The presidential decree titled Steps on Strengthening the Banking System of Ukraine speaks about the creation of independent service of banking supervision, and the Cabinet of Ministers is called upon to develop the program for 2001-2003 on the increase of concentration of banking capital by “uniting and joining the commercial banks, creating bank holding companies. This means there will be fewer banks as controlled entities and more controlling structures. The supporters of independent banking supervision usually refer to the EC countries: there banking supervision is independent and it is not directly subordinated to the central bank. Let us attempt to find out what this is like this in reality.
In France the structures that carry out the supervision over the banking activity function under the oversight of the Bank of France and the Ministry of Finance, i.e. their independence is relative. And in Germany the independent Federal Department on Credit Issues has been completely eliminated, and all its authority has been transferred to the Federal Bank. Currently in the FRG a wide discussion is underway on the number and scope of authorities on bank supervision to be transferred to the Federal Bank. Perhaps in our country an independent body of banking supervision is also being created only for the purpose of its later liquidation or being joined to the NBU?

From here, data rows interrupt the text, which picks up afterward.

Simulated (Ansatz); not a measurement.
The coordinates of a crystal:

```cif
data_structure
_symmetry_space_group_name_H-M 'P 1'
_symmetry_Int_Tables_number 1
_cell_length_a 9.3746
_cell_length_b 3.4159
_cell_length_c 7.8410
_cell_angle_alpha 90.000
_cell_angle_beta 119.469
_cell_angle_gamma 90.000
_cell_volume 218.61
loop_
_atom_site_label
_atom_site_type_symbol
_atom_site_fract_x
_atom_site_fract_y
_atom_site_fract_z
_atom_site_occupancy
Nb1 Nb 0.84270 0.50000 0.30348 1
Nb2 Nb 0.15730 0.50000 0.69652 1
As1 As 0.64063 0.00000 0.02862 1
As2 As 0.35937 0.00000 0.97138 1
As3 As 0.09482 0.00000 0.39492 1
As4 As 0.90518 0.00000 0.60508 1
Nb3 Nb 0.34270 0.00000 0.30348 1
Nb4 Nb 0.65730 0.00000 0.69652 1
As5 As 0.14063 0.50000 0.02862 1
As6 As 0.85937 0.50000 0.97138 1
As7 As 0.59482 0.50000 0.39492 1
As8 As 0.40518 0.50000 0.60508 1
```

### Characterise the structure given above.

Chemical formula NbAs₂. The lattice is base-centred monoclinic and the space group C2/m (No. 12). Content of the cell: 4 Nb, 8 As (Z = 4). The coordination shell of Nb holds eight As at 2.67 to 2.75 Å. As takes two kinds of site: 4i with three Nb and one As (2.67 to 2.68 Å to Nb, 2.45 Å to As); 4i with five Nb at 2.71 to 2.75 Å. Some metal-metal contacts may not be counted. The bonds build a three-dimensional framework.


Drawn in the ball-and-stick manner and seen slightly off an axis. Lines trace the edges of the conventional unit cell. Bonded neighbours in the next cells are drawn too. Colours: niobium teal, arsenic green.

The USA can serve as an example of a truly independent banking supervision. But there (this is connected with the specifics of banking legislation, namely the limitation of capital concentration and the support of competition at the financial market) a number of small banks have been preserved. This was precisely what promoted the shaping in the USA for more than one decade a banking supervision system represented by the Federal Insurance Corporation (founded in 1933 — Ed.) reporting to Congress (actually, FDIC directors are appointed by the President, two to six year terms, while the Comptroller of the Currency is an ex officio member — Ed.). That is, more banks were appearing (it was actually set up because banks were failing during the Great Depression — Ed.) and, as a consequence, the independent system of banking supervision was created. Meanwhile, in Ukraine everything is quite the opposite: the number of banks is to decrease, in which connection we are introducing the new body, an independent committee of bank supervision. At this it is not clear what it will report to: directly to Ministry of Finance or to the Cabinet of Ministers. If we follow the American analogy, it is to be subordinated directly to Verkhovna Rada (sorry, but here our learned author is just plain wrong: the FDIC and Federal Reserve are independent agencies within the executive branch — Ed.). But will it then have the right of legislative initiative or will it be limited only to oversight?
Thus far we can anticipate what will happen after the creation of this oversight body. Budget expenses will immediately rise as it will require office premises in Kyiv and the regions, equipment, transport, etc. Also to be paid will be the salaries of new comptrollers involving considerable funds, for it will be necessary to attract high level professionals. Incidentally, according to information from unofficial sources, specialists of the Department of Prudential Oversight (What? Cautious supervision? Official Ukraine’s genius for bureaucratese never ceases to amaze — Ed.) of the NBU that presently carries out bank supervision are in no hurry at all to make the transition to a new oversight body. Maybe this can be treated as follows: today a new structure is created, tomorrow it will be abolished, and the NBU is eternal.
It is also unlikely that the expenses for the NBU will be reduced after taking bank oversight from its competence, since nobody is going to deprive the National Bank of the function of overseeing the observation of banking legislation. Consequently, the NBU will have to create a certain inspection subdivision, and instead of one body that controls banks we shall get two, in practice duplicating each other.
But this is not the end of it either. According to the new bill On Banks and Banking Activity the NBU will get broad authorities to audit all bank founders and shareholders. Consequently, the new body, having inherited all the supervisory authorities of the NBU, can turn their attention to large-scale entrepreneurs and firms.
Who benefits from the creation of banking supervision outside the NBU? Those who want to bridle all the financially intractable bankers and major shareholders with their benefaction. In addition, it will be easier to eliminate competitors on the banking services market. The NBU itself, which has its own position on how to solve bank problems, will also have its own problems. As a result, a useful weapon appears for use in the competitive battle on the financial market, since while the services of bank supervision remain with the NBU, it is very inconvenient to manage them over the head of its governor.
Without doubt, bank supervision needs crucial restructuring along with a review of its functions and degree of its responsibility. But the creation of independent bank supervision in the immediate future will not improve but on the contrary aggravate the situation on the financial market. Obviously, neither the banks themselves, their depositors and shareholders, nor the economy of Ukraine will benefit from it.